This is an archive of the discontinued LLVM Phabricator instance.

AMDGPU: Reduce the number of expensive calls in SIFormMemoryClause
ClosedPublic

Authored by cfang on Jan 22 2021, 4:21 PM.

Details

Summary

RPTracker::reset(MI) is a very expensive call when the number of virtual registers is huge.
We observed a long compilation time issue when RPT::reset() is called once for each cluster.

In this work, we call RPT.reset() only at the first seen cluster, and use advance() to get
the register pressure for the later clusters in the same basic block. This could effectively reduce the number
of the expensive calls and thus reduce the compile time.

Note: I am still seeing a couple LIT failures with the current state of this patch.

Diff Detail

Event Timeline

cfang created this revision.Jan 22 2021, 4:21 PM
cfang requested review of this revision.Jan 22 2021, 4:21 PM
Herald added a project: Restricted Project. · View Herald TranscriptJan 22 2021, 4:21 PM
Herald added a subscriber: wdng. · View Herald Transcript
rampitec added inline comments.Jan 22 2021, 4:48 PM
llvm/lib/Target/AMDGPU/SIFormMemoryClauses.cpp
332

I am not sure, but likely RPT.getNext().isValid() has the same result as using !InitializedInBlock.

337

This second advance is not needed. reset() sets iterator before MI, not after.

340

LiveRegSet LiveRegs = ...
Make sure you are actually copying it, not taking a reference.

363

Move it down after "Ind->insertMachineInstrInMaps(*B);" and reset on B, not on MI. Technically MI's iterator is not valid for RPT purposes after bundling.

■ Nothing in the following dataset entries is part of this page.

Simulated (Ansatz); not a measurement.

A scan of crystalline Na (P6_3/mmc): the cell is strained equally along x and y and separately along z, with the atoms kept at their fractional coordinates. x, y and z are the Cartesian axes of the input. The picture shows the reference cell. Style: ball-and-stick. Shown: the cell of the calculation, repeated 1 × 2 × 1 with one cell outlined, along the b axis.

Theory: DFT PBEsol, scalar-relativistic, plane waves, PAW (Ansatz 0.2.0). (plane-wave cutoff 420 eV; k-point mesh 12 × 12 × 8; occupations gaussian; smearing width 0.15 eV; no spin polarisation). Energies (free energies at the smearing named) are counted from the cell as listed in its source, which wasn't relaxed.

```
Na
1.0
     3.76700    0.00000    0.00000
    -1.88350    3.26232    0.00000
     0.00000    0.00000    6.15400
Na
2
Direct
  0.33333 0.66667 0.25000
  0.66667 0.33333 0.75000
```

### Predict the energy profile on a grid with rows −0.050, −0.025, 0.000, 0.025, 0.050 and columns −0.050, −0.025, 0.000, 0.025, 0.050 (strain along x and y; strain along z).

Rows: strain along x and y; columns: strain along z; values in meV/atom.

cfang added inline comments.Jan 22 2021, 6:17 PM
llvm/lib/Target/AMDGPU/SIFormMemoryClauses.cpp
340

How to clone a copy? I can not find a suitable RPT function for that purpose.

363

Shouldn't we also restore before the continue when there is just one instruction?

cfang updated this revision to Diff 318810.Jan 23 2021, 10:41 PM

Make a few changes based on comments, Thanks!

  1. Use RPT.getNext().isValid() instead of InitializedInBlock;
  2. Make an actual copy of the Live Register Set in stead of the reference itself;
  3. Move the restore of state down after "Ind->insertMachineInstrInMaps(*B);" and reset on B, not on MI

PS. There are still LIT test failures complaining instructions not matching.

This looks good to me, be we need to understand what are these lit failures.

cfang updated this revision to Diff 319143.Jan 25 2021, 3:28 PM

Fix LIT failures.

rampitec accepted this revision.Jan 25 2021, 3:32 PM

LGTM. Thanks!

This revision is now accepted and ready to land.Jan 25 2021, 3:32 PM
MaskRay added a subscriber: MaskRay.EditedJan 26 2021, 9:14 AM

In your commit the message has just Reviewers:. The Reviewers: list does not necessarily mean all the people on the list have acknowledged the patch so Reviewers: is mostly useless. Many people agree that both Reviewed by: & Differential Revision: should be present.

arc amend can fetch the Phabricator summary and amend the local description.

You can install llvm/.git/hooks/pre-push to prevent accidental Summary:, Reviewers:, Subscribers: and Tags:.